Pisco Punch, the preferred drink of 49ers


Saturday is National Pisco Sour Day, the only holiday dedicated to the Peruvian spirit Pisco. We have a soft spot for Pisco since it got its introduction to the States right across the street at the Montgomery Block Building, which stood from 1853–1959, when it made way for the Transamerica Pyramid (See it, below, a month after the Great Quake of 1906).

The Montgomery Block, at a modest four stories, was arguably SF’s first skyscraper, and housed the offices of people like Mark Twain and Jack London, in addition to the Bank Exchange Bar, where bartender Duncan Nicol (above-left) concocted the Pisco Punch.

The punch contained lime and pineapple, but the original recipe has been shrouded in mystery. We got in touch with Pisco authority and Pisco Latin Lounge co-owner Guillermo Toro-Lira, who wrote two books on the subject, to find out more about the famed tippler.

Where did you try your first pisco or pisco punch?

I tried my first pisco (a Pisco Sour) in my native Lima, Peru when I was around 16 years old. My first Pisco Punch was prepared by myself for Thanksgiving of the year 2000.

What does the name of your book, “Wings of Cherubs” refer to?

The famous English writer Rudyard Kipling visited the Bank Exchange in the 1880s and tried a punch. He mentioned about the secrecy of the recipe and wrote that he thought “it was made of shavings of Cherubs’ Wings.” I borrowed his last part in allusion to uncovering the Pisco Punch recipe.

How did you go about researching your two books on the subject of pisco?

I started researching the historical relations of Peruvians in the history of California by the end of the 1990s. I was surprised on how significant it was and decided to write a book, mainly for Peruvians to know about.

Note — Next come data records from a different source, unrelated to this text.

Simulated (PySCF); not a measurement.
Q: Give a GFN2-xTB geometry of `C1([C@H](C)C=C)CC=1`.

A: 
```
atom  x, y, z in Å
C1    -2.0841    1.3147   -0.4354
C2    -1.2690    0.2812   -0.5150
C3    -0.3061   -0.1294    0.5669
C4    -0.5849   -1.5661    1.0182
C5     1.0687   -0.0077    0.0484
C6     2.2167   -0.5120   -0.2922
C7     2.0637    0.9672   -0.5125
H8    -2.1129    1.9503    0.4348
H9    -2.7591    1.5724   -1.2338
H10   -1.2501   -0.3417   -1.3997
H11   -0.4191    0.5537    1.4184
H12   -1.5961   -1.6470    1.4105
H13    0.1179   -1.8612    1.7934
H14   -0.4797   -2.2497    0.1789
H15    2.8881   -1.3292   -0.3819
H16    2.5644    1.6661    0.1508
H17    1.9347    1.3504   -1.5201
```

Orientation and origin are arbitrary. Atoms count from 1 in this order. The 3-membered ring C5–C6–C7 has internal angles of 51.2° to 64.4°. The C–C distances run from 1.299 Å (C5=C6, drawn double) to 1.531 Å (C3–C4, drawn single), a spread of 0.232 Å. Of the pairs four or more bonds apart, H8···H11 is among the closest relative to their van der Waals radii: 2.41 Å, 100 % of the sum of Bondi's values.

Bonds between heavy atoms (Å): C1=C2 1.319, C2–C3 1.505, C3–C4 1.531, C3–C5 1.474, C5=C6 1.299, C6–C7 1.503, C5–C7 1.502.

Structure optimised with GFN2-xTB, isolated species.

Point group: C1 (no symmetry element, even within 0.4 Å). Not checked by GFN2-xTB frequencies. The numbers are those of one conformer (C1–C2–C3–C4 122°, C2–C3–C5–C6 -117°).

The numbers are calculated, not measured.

When I discovered the existence of Pisco Punch, I decided to write the book centered on the Pisco Punch aspect but including the general Peruvian part too. This was “Alas de los Querubines” (“Wings of Cherubs”). It won a Gourmand award in 2007. One year later it was published in English. My second book, “History of Pisco in San Francisco,” is more historical and shows the historical evidence used in the research of Wings… It has been publshed only in English.

How did pisco wind up a Gold Rush staple?

When San Francisco was a small village with a couple of hundred of habitants back in the 1830s, Pisco was one of the drinks they were used to. It came from Peru in sailing ships doing business trading hide and tallow from mission Padres and Ranchers. When the Gold Rush started, Pisco was already in SF. Many an East Coaster tried Pisco for the first time in SF, not in Peru, and thus its association with the City.

We hear that a pisco-style brandy was also made from California grapes when true Pisco was unavailable. Is that true? Do any wineries make a pisco-type brandy today?

One “aguardiente de vino” (wine distillate) was made in Sutter Fort in Sacramento in the early 1840s. As such, it could have been considered a “Pisco.” But today nobody in the US can make a wine distillate and call it Pisco by US Law.

Do you know Nichol’s secret Pisco Punch recipe?

I think I do. At [Pisco Latin Lounge] we serve there what we believe is Nicol’s recipe, down to the Pisco Italia type, the gum arabic, distilled water, Hawaiian pineapples, and Mexican limes.